La Nochebuena means  "The Good Night", the night that Jesus Christ was born. It's Christmas Eve, and it is a big deal in Latin America and Spain, much more than Christmas day. 

In Cuba BC (before Castro) we celebrated with a "Cena de Nochebuena", a wonderful feast which took place late at night. Then we went to "La Misa del Gallo" or Midnight Mass and continued to celebrate the season until January 6th, El Dia de los Reyes Magos, when the Three Kings would bring presents to the children. 

Fidel and his Communist comarades did not allow Christmas,  because of that Religion thing totalitarians are so against. However, people stubbornly insisted on celebrating, even under Fidel's oppression and with very little to celebrate with.  So the Communists cleverly scheduled other celebrations (harvest, the Revolution) for the same December dates. Just like the ancient Church scheduled Christmas celebration near the pagan winter solstice celebrations.

 On our last Nochebuena in Cuba,  I remember quietly peaking over the wall that separated us from our neighbors, and watching them celebrate. It was 1967 and our family was not celebrating anything, my father had been sent to a “labor camp” for the crime of wanting to leave Cuba, and my mother was doing all she could just to feed us. 

The neighbors had put together tables and old doors on top of barrels to create one huge table, covered with various table cloths, at which all the family could be seated. It was late at night and along with the one spot light at the corner of the roof, which poorly illuminated the concrete patio, there were kerosene lamps illuminating the faces of the people gathered together to celebrate. I thought they looked beautiful, as they laughed and enjoyed themselves.

I couldn’t really distinguish the food on the table, but I pretended it held all the traditional foods, a roasted pig, plantains, rice, black beans, wine…. Not likely since  food was rationed and very hard to come by. Our neighbors had probably saved up provisions and pooled resources with other relatives for this celebration. There might have been some cans of eastern European peaches, with strange writing on the label... that was sometimes a special item available for the holidays.

Once we got to the US we resumed celebrating Nochebuena on Christmas Eve with our extended family, eating all the traditional Cuban foods, with roasted pork as the main course. A shoulder roast is great, cooked in the oven, but the real traditional way of cooking pork is by roasting it whole, in a pit in the ground, wrapped in banana leaves…or aluminum foil.

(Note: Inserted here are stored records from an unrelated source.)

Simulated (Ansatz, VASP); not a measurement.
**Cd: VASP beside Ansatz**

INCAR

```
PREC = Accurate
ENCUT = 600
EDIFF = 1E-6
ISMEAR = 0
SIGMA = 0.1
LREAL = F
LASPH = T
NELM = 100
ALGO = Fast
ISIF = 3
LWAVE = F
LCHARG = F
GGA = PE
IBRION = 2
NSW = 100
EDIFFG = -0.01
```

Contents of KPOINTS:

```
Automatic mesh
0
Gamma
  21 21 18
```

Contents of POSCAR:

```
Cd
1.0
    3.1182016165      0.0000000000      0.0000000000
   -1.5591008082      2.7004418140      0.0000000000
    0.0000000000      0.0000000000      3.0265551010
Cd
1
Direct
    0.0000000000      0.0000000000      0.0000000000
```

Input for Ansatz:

One year, after my parents came to live with us, my father decided he wanted to roast a pig the traditional way. We needed to find a whole pig, specifically a young tender one. My brother in law, Daniel, generously offered to take him to a livestock auction to buy a pig. Daniel doesn’t speak Spanish, and my father spoke  broken English, but he and Daniel had often gone hunting together, and they seemed to communicate well enough to manage just fine.

Off to the auction they went. Papillo was very excited, he loved livestock and this was his first auction. A HUGE pig was brought out and Papillo--who had a very expressive face and definitely talked with his hands--made an animated comment about the size of the animal. Unfortunately, Daniel thought my father was saying how much he liked the pig, and so he bid on it! 

The more Papillo exclaimed, the more Daniel bid. I think by the time my father realized they were buying the pig, it was too late. They had to borrow a trailer to bring it home!

My father was furious—furious with himself, with Daniel, with the huge job ahead of him. But he was never one to shy away from a difficult task, so he butchered the pig (I was grateful that this took place at Daniel and Nina’s house). However, the beast was prepared for cooking in my kitchen; my whole kitchen was taken over for several days. Every counter top and surface was covered with pork meat. Some of the pork was fried, but most of it was “adobado” (marinated) with mojo for roasting.

We decided to invite the whole neighborhood to join in the feast. A huge pit was dug in a neighbor’s yard; my father got up in the middle of the night, and tended the roasting pig until the middle of the next day. We had a marvelous neighborhood feast.   That was over twenty years ago, and we no longer live in that neighborhood, but the other day I ran into one of those neighbors and he talked about “the time we had the roasted pig.” 


I consider this is the centerpiece of Cuban cooking. Every major celebration would hopefully include a roasted pig, preferably roasted in a pit in the ground. Here is how you make lechon on a smaller scale, in the oven. I didn't pay attention the many times my parents prepared lechon, but fortunately my godmother Tia China taught me how to do it, after my father passed away. Tia China is my father’s youngest sister and I love her! We think a lot alike and have had a lot of great times together throughout the years. She even went camping with us at Lake Powell, while in her seventies. 

     1 Pork shoulder or Fresh Ham 
     Salt, lots
     A whole head of garlic
     1-2 cups Mojo (buy at Latin markets, or make your own. Click here for recipe)

Wash the pork and pat it dry with paper towels. Do not remove the fat. Rub with lots of salt. Puncture with a knife all over.
Peel and mash garlic cloves, I use a mortar and pestle. Add a tablespoon of salt. Put this paste into the holes you made in the pork. Pour mojo over the whole thing. Cover and marinate in the refrigerator, at least over night.

Bake uncovered, fat side up. First 15 minutes at 500 to toast the outside, then 30 minutes at 350 degrees, after that turn the oven down to 325.  Bake ½ hour per pound, or till meat thermometer says it’s done (180 internal temp).  Puncture fat every so often with a fork. 

Eat it with all the trimmings (yuca, tostones, frijoles negros, arroz, flan, etc), but most of all with family and friends! 

Feliz Navidad!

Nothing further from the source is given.